Teton Crest Trail Sunset-2.jpg

Grand Teton National Park: Backpack the Teton Crest Trail

Backpack the Teton Crest Trail

Teton Crest Trail Sunset-2.jpg


Duration: 4 days/3 nights point-to-point hike

Distance: ~36 miles (depending on entry/exit point)

Elevation gain: 8,800' gain, 9,900’ loss

Trailhead: Top of Rendezvous Mountain

The Teton Crest Trail is the trail of hikers’ and backpackers’ dreams. It follows the ridges and valleys behind the behemoth peaks for which Grand Teton National Park is so famous, it crosses over high mountain passes, descends into lush forests, and passes through meadows and fields that depending on the season can be in full bloom or already donning their fall colors.

Planning your hike on the Teton Crest Trail

Are permits required? Yes, and like any scenic trail in a national park they are popular. Each year, on the first Wednesday of January at 8am MST the park allows one third of each camping zone to be reserved through recreation.gov. These advanced reservations are $45. The remainder two thirds of the camping spots will be left open for first-come, first-serve permits that hikers can be pick up as early as one day prior to their desired trip date. These walk-up permits are $35.

The common camping zones for this hike are Marion Lake, Death Canyon, Alaska Basin, Cascade Canyon South Fork, Cascade Canyon North Fork, and Upper and Lower Paintbrush.

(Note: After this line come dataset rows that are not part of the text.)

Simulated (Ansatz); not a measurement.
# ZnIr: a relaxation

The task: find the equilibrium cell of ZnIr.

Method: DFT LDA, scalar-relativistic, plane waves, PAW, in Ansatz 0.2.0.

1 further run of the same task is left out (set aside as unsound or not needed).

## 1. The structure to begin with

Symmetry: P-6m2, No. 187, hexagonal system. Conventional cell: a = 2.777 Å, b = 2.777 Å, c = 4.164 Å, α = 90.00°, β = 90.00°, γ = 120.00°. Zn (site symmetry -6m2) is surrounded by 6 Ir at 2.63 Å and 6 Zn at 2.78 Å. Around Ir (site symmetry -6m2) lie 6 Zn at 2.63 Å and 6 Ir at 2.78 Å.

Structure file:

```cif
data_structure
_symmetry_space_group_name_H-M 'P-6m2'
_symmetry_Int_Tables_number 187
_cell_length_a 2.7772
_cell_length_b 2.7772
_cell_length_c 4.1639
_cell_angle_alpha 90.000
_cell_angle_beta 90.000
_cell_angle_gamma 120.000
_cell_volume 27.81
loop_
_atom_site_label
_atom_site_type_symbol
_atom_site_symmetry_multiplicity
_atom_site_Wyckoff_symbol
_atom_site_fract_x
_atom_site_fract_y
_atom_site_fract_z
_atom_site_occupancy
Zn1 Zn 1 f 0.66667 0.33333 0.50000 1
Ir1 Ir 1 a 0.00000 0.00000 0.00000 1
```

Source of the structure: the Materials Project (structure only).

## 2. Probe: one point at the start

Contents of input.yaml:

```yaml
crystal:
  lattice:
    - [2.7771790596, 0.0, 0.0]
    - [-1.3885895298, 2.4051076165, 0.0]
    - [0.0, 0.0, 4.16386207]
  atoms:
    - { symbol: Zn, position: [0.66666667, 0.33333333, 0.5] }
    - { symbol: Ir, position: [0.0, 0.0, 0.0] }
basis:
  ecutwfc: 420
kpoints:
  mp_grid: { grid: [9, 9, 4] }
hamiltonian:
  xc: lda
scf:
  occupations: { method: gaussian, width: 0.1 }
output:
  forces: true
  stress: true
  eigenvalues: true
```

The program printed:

We camped at Marion Lake, Sunset Lake in the Alaska Basin zone, and Cascade Canyon North Fork. All three sites were spectacular!

Our durable camp site in Alaska Basin

Our durable camp site in Alaska Basin

How to get to the trailhead: Grand Teton National Park is located just a convenient 20 minute drive from the Jackson Hole airport. While most people exit the trail at String Lake, there are a few entry points for this hike. The trail traditionally starts at the Phillips Pass Trailhead.

Another popular route hikers take to link up with the trail is Granite Canyon, inside the park.

Finally, some hikers (like me) choose to take the Aerial Tram in Teton Village to the top of Rendezvous Mountain and link up with the trail that way. This options bypasses a few miles and a few thousand feet of elevation gain in 12 short minutes. Even though I initially felt guilty for not hiking the “true” Teton Crest Trail, I loved getting whisked up to the mountain and enjoying the sprawling views along the way. The tram ride costs $35/person if you book your tickets online in advance (book tickets here). If you choose to buy tickets when you arrive in Teton Village the tickets will be $43/person.

Since this hike is a point-to-point you will either need to have two cars to use to shuttle from trailhead to trailhead or you will need to book a taxi in advance. We called the day before our hike to schedule a cab to pick us up at the Jenny Lake Lodge (we parked our car at the nearby Paintbrush Canyon parking lot) to take us to the Aerial Tram. We used Jackson Hole Taxi and it was such an easy and seamless process. The cost of the shuttle was $80 total. You can call to make a reservation at (307-699-3369) or you can make a reservation through their website. You can also park your car at your starting point and take a cab from the exit point but it’s more difficult to plan your exit time in advance. Alex and I also thought that after a few days on the trail we wouldn’t feel comfortable being in a confined cab with a stranger.

When to go: July-September. Make sure to check the snow conditions if you plan your trip toward the beginning of the season. If it was a high snowpack year there will likely be snow lingering on the high passes that may make route-finding difficult.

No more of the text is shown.